First, you can find the architecture and deployment recommendations in the documentation below:
https://documentation.wazuh.com/current/quickstart.html

Generally, sizing Wazuh instance is less about the number of agents alone and more about how much data those agents are actually generating. The main things to consider are:

- EPS (events per second) - affects CPU and RAM usage
- Log volume/noise level - affects processing and indexing performance
- Retention period (30/60/90 days, etc.) - affects disk usage

For example, 600 quiet endpoints sending minimal logs will behave very differently from 600 servers generating high event volumes.

For your environment size, starting with an all-in-one deployment on OCI would be my advice. You can begin with something around

- 16 vCPU
- 16 GB RAM
- 1–2 TB storage (depending on retention and log volume)

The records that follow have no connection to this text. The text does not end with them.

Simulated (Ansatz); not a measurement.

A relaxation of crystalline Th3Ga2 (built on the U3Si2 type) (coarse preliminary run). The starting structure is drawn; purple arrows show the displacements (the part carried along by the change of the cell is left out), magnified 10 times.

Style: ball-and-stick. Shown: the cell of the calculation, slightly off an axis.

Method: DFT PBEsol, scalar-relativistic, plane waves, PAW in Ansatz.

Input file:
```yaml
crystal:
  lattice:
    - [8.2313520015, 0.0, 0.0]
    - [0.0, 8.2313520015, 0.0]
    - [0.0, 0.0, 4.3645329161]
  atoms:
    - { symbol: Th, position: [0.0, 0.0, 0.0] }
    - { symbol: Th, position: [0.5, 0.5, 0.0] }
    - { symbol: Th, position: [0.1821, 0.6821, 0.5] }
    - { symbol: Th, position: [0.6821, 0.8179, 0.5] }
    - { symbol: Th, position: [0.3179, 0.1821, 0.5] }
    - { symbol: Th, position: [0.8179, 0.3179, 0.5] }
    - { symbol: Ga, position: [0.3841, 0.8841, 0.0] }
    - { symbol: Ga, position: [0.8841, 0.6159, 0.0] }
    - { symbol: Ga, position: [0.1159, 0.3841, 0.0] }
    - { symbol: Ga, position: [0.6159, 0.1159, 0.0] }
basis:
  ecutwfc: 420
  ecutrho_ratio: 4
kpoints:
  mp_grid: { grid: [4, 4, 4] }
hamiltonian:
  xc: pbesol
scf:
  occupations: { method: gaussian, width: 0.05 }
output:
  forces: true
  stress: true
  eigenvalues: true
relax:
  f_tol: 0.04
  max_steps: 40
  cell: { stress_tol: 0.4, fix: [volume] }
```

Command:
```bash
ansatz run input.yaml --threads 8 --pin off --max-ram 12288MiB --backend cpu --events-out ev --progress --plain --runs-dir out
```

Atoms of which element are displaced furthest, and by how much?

Then monitor how the environment behaves and scale from there if needed.

You should especially keep an eye on the statistics files below:

/var/ossec/var/run/wazuh-analysisd.state:
The events_dropped variable indicates if events are being dropped due to insufficient processing resources.

/var/ossec/var/run/wazuh-remoted.state:
The discarded_count variable indicates whether messages from agents are being discarded.

Reference:
https://documentation.wazuh.com/current/user-manual/reference/statistics-files/index.html

Wazuh does not really have a strict "max EPS per node." In most cases, the limit depends on the available hardware and how much workload the node is handling.

In summary, my recommended approach is
- Start with an all-in-one deployment
- Monitor EPS, storage growth, and dropped/discarded events
- Then scale horizontally (by adding nodes and creating clusters) only if the workload requires it.

This will give better visibility into the actual resource requirements of your environment instead of over-sizing from the beginning.